Come up with correct normalizing code for fields
Opened this issue · 4 comments
We need to come up with the right rules for normalizing the fields in the master table. For instance, deciding to have all ship names in capital letters, or getting rid of bad characters from callsigns.
The file where we will keep track of these normalizing rules is here: https://github.com/GlobalFishingWatch/identity-matching/blob/master/table_building/fieldnormalizing.md
I'm assigning this to @Bjorn-skytruth, but I am also equally assigned to it.
Here are examples of callsigns from type5/24 messages and registries and how they should be normalized.
callsign | source | normalized callsign |
---|---|---|
HO_4007 | type 5 | HO4007 |
BL-2099 | type 5 | BL2099 |
6 N K J | type 5 | 6NKJ |
A | type 5 | |
BBIM2 | IOTC | BBIM2 |
412677390 | IOTC | |
YEA. 4420 | IOTC | YEA4420 |
Unknown | IOTC | |
BJ4089Â | WCPFC | BJ4089 |
cb3290 | SPRFMO | CB3290 |
(blank) | ICCAT | |
326DAEJIN | CLAV | |
306GANGWON | CLAV |
Normalization Rules for callsigns
- Remove all characters that are not numbers or standard letters
- Capitalize letters
- Remove all spaces
- Remove any callsign that does not have from 3-7 characters
- Remove the callsigns 'UNKNOWN', 'Unknown', and '(blank)'
Normalizing names will be considerably more complex. Examples of name and callsigns can be found here. Issues to resolve, roughly in order of importance:
- Capitalize name
- Remove the text 'No.' (Nº sometimes found in registries)

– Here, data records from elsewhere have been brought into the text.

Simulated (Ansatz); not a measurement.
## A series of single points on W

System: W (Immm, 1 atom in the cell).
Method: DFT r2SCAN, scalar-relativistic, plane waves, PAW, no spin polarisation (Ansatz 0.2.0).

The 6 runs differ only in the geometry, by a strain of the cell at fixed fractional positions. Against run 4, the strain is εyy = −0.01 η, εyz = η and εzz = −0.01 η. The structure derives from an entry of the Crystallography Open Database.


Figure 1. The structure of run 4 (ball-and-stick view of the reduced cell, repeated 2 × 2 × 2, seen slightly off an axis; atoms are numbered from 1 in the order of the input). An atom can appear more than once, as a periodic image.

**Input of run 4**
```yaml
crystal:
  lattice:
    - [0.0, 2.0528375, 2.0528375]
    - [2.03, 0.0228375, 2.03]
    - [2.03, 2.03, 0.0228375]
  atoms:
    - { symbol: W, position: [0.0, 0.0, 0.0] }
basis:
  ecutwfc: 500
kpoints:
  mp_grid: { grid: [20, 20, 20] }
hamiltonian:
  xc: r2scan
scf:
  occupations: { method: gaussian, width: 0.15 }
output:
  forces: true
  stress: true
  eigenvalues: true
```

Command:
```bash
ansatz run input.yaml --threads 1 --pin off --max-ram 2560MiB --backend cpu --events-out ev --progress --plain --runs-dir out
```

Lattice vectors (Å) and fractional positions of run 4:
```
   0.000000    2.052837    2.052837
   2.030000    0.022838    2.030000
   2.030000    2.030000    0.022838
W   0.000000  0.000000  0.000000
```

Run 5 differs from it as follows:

- Move the number from before to after name
- Remove characters -#'
- Replace roman numerals with numbers
- Remove F/V and F/B from the name
- Fix foreign accented letters that come up scrambled in the registries, there is a pattern but it may be complex to work out. Turkish names are almost indecipherable.
- Replace number words with numbers
@Bjorn-skytruth this is very helpful -- I think we can do most of it in BigQuery, but it will take some work to get the regex expressions correct.